Amid the constant flow of transfer rumours this week, you may have missed that West Ham have found themselves in trouble with FIFA.
The story is that back in May they failed to pay Eintracht Frankfurt one of the instalments that they owe for striker Sebastien Haller.
The German club complained to FIFA, and there was a secret, behind closed doors meeting about the issue this week, with West Ham facing a transfer ban if they don’t pay up.
The story has been widely covered in Germany over the last weeks, with it explained yesterday that Frankfurt are even considering selling the debt on to wash their hands of the issue.
Either way, the Hammers have not come out of it looking good and today sees them receiving plenty of criticism from Frankfurter Neue Press and journalist Nico Scheck.
He explains what the current situation is and how we’ve gotten to this point, before basically laying into West Ham as much as possible.
‘The Londoners make themselves look ridiculous’ he writes, stating that those in charge at the club must have missed the lesson from their parents where it’s explained ‘if you can’t afford something, you can’t buy it.’
West Ham, a ‘proud club’ seemed to have not been taught this and as a result ‘are making a fool of themselves’ over Haller.
As far as he’s concerned, this sort of behaviour is ‘unworthy’ for a Premier League club, particularly one with grand ambitions who have spent a fortune on signings in recent years.

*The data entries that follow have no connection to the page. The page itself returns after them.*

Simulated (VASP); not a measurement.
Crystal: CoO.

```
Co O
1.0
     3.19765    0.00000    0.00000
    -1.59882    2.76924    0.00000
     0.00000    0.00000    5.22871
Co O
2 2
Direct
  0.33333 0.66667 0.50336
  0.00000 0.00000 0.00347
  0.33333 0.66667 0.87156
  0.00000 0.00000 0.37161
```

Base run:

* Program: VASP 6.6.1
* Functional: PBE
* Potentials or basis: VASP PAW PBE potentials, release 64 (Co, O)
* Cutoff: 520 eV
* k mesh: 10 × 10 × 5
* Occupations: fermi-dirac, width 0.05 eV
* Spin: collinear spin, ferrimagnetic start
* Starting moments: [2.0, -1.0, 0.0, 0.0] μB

Not that that has worked out, Scheck explains, given they’ve finished 11th, 13th, 10th and 16th in the last few years.
In fact, as far as he’s concerned that’s something which has turned the club into ‘a laughing stock instead of a summit conqueror’.
The fact they can’t pay for Haller ’fits the picture’ and perhaps a transfer ban from FIFA ‘wouldn’t be so bad after-all’.
At least then, Scheck argues, West Ham ‘wouldn’t be able to spend any more money they don’t have’ and force other clubs into a situation like this one.
Harsh words, maybe, but ones it’s hard to disagree with at the same time.